Friday, February 1, 2008

THE MASTER'S PUPILS

Hungarian photographer Andre Kertesz discovered the magic of the small hand-held camera sometime after World War One. Slightly younger than Kertesz and no less energetic about this new approach to making pictures was Frenchman Henri Cartier-Bresson, who put aside his paints and brushes during the early 1930's and by the 1950's had changed how future generations of photojournalists viewed the world through their lenses.
Before Kertesz and Cartier-Bresson, print photographers shot their assignments on bulky large format view cameras. While these cameras produced a high quality negative for the print engravers to work from, these cumbersome machines often made it difficult for photographers to capture meaningful situations.
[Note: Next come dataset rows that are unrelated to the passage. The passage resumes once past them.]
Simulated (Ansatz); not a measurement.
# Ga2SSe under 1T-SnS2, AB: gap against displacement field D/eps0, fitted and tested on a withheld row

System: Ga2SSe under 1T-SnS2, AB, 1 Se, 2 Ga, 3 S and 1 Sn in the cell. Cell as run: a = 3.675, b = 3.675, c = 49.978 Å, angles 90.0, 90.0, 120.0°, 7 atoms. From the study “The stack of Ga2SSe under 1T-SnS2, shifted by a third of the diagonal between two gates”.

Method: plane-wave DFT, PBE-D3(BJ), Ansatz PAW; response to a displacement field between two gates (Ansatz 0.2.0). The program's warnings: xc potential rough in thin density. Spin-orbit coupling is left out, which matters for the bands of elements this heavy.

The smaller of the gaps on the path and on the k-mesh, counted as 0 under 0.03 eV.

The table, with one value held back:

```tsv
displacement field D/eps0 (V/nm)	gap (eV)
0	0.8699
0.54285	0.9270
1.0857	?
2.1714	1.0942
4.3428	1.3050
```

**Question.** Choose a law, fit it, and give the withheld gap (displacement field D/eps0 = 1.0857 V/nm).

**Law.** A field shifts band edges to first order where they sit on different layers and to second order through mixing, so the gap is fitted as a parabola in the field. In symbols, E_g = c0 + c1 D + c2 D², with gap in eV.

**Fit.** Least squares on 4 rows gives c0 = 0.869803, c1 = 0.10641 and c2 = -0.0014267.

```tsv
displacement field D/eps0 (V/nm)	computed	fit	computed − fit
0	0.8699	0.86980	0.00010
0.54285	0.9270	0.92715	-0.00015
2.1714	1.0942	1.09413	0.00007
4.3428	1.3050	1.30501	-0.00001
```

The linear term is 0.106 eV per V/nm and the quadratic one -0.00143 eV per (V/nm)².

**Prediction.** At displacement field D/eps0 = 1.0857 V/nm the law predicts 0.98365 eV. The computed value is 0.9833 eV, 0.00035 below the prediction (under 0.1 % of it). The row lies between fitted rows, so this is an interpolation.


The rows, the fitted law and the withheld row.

During the mid-nineteen twenties the 35mm Leica camera was introduced to the mass market. In Europe these smaller hanb-held machines were quickly adopted by press photographers who shot for the picture-oriented news magazines that were emerging during this same period. At the same time faster, more light sensitive films now allowed these photographers to begin shooting pictures in natural light situations that had once demanded artificial light sources to make photography possible. For the first time photography was able, on a regular basis, to capture candid segments of time from real situations rather than stilted looking posed photographs set-up by the photographer.
Both Kertesz and Cartier-Bresson worked during this period, independent of each other, and yet moving in the same visual direction. Both adopted the small cameras ability to be unobtrusive witness to the events they were tasked to record. Both men, however, took the new emerging technology a step further, re-defining the photographer's role as passive observer through their unique styles of composition through decisive framing and shooting. In the 1950's Cartier-Bresson gave this poetic visual point of view a name of it's own, "The Decisive Moment".
Both Kertesz and Cartier-Bresson created photographic images that celebrated a special kind of visual balance which they saw through their view-finders and chose to record on film. Both chose to capture their own worlds of visual order in the day-to-day chaos they were sent to report on. Both had taken the profession of photographer a giant step beyond the popular notion that people who made photographs for a living were merely "operators" of those devices who used the camera to capture what was in front of the lens without any regard to the organization of those elements framed in the view-finder. They were the first to question the cameras supposed objective view of reality; that the camera could not lie, and that any photograph was a truthful rendering of the thing in the photograph
Indeed.
Kertesz and Cartier-Bresson worked in Paris during the 1920's and 30's. Both men came to America, Kertesz prior to World War Two and Cartier-Bresson afterwards. Kertesz's career dipped into relative obscurity until the late 1960's while Cartier-Bresson enjoyed both artistic and journalistic success even after he put down his cameras and returned to his paints and canvas during the 1980's. A slightly bitter Kertesz finally received the recognition he deserved during the 1970's and 80's He had been invited to America based on his work in Paris during the 1930's. Unfortunately American publications were not ready for his kind of photographic vision and he spent 20 years trapped into doing commercial photography styled to the visions of others. Once Kertesz's work was criticized by a New York editor who told him his pictures said too much and needed to be simpler.
Indeed again.
Today's photojournalism consists mainly of followers of the W. Eugene Smith school of photography. Young newspaper photographers tend to follow in those giant footsteps. Smith was a committed journalist who believed in the absolute truth of the photographic image and the social problems it could expose and hopefully help to overcome. There is a smaller group of photographers at work today, mostly for magazines in America and newspapers and magazines in Europe, who question the basic truthfulness of the photographic process. Sean Callahan, former photo editor for The New York Times and American Photographer magazine, labeled the photos produced by this group the New Photojournalism. Callahan felt the work produced by these people had more in common with art photography than mainstream newspaper photography. Indeed, they had more in common with the work of Kertesz and Cartier-Bresson.
These New Photojournalists had much in common with a group of young writers author Tom Wolfe had dubbed the New Journalists. Grounded in the school of news reporting these writers also utilized certain literary techniques that gave their reports a totally different voice than traditional news writing.
For the New Photojournalists assuming the visual voice of a more literary kind of photography meant admitting that these photographs did not represent a completely unbiased point of view. Like the New Journalism the resulting photographs of the New Photojournalists often revealed the presence of the person making those photographs. These pictures were often more immediate and subjective than traditional photojournalism.
The work of Kertesz and Cartier-Bresson also reflected their presence through the intimacy of the moments recorded and the way in which they were recorded.The notion that a photograph was only the result of a chemical-mechnical process "operated" by a photo-technican had finally been laid to rest.